Okum redesigns the common
extension cable

| 4 comments
 

Los Angeles based furniture designer David Okum has reimagined the extension cable to create a flexible row of wooden spheres and cubes containing multiple sockets that also prevent the cable from tangling.

Oon extension cable by Okum

Made from cubes and spheres of Connecticut hard maple and zig-zag cloth-covered cable, the Oon has been designed as an alternative to the white plastic extension cable that can be found in millions of homes.

Oon extension cable by Okum

"While organising our design studio, I couldn't help but notice the thoughtless power cord that ended in a tangled mass in plain sight. I wanted to replace it with one a bit more inspired and found nothing on the market," David Okum told Dezeen. "Being a product designer, I naturally took it upon myself to design one I would want to use."

Oon extension cable by Okum

It features three plug sockets that rotate to suit different situations and a cable that extends to six feet.

"The shape of the product is inspired by my love for simple geometric shapes," explained Okum. "The final form was refined through multiple iterations used in real life."



The spherical shapes were included to prevent the cable from tangling on itself, while the blocks house the sockets themselves and provide stability. Oon uses self-contained sockets made in the USA that are polarised for extra safety.

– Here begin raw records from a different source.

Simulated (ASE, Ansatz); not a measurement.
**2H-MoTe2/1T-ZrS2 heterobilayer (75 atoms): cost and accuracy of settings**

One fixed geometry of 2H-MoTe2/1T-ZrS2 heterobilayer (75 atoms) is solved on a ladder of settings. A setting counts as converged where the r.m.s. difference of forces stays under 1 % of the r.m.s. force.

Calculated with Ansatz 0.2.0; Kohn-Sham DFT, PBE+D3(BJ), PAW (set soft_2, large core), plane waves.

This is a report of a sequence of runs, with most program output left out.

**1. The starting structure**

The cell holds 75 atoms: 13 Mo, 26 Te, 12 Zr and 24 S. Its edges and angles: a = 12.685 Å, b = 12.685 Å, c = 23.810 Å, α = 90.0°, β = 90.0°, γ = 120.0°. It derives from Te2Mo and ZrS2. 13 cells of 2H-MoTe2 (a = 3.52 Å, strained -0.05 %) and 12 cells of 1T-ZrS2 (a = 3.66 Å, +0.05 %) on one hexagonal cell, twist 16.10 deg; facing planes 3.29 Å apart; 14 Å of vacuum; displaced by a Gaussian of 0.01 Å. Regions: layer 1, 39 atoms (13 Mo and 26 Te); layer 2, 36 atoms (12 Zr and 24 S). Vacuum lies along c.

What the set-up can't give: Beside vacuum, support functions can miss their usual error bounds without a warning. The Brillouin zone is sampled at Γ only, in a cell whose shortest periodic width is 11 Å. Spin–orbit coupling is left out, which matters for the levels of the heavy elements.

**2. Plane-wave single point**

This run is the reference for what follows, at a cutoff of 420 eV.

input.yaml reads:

Oon extension cable by Okum

Okum chose materials that would be hardwearing but could also be used to create an object that homeowners would be happy to leave on display rather than hide away.

"The wooden cubes require an eleven step process to go from rough lumber to completed socket," he explained. "Our products continually go through refinements and tweaks even after they are said to be complete."

  • james

    It does seem problematic/dangerous that an extension cord looks so much like a toy for toddlers.

  • http://www.libertydisciple.com/ The Liberty Disciple

    This suddenly makes you wonder why power-strips have been made into completely static blocks of plastic.

  • Andreas

    Why didn’t I think of this? So simple!

  • EM-K | Rethink Design Studio

    Definitely more appealing but the concern for children’s safety is a valid point.